First of all, look at the revision history. The question was posted, then revision 3 fixed some grammar errors, and the question was closed. After that it was reopened and closed again. However, between the first closing, the reopening, and the second closing, no meaningful changes were made to the post. Really, none at all, just re-tagging. Finally, the question is now reopened after being rephrased and re-titled.
Why did this happen? No mystery at all. The original question title was How do you explain your friends that anime is different from cartoon?. Is it a good title for a QA site? Definitely not. It implies debate, because everyone has different friends and will use different ways to persuade them. In this form, there was no way to give a reasonable and fact-supported answer.

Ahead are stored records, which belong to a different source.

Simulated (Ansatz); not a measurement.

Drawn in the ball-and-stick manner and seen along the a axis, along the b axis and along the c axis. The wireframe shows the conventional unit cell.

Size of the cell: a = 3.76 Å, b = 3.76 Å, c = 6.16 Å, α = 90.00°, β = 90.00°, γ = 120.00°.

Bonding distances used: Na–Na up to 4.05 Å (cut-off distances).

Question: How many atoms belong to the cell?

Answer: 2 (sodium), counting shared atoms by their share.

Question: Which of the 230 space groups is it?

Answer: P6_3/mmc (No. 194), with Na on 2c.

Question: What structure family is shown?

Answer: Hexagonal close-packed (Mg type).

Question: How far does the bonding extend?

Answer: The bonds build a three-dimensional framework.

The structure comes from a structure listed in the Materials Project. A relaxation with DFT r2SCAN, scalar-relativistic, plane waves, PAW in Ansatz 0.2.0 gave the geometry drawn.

Now, at the last revision (rev. 7 at the moment), the title is What differentiates anime from regular cartoons?, and the question (after being rephrased) asks exactly this. The differences between anime and cartoons. Can it be answered now? Absolutely. There clearly are differences between anime and cartoons, otherwise there would have been no differentiation between them. So in this form, the question can be answered, thus it was reopened. The amount of votes for both the question and the answers also suggest that the community likes them.
Basically, this process is not unique: many questions start in a bad shape, get down-voted, closed, then edited and reopened (maybe multiply times). There's nothing wrong with it really, that is why the reopening feature is there: to give the opportunity to improve the question.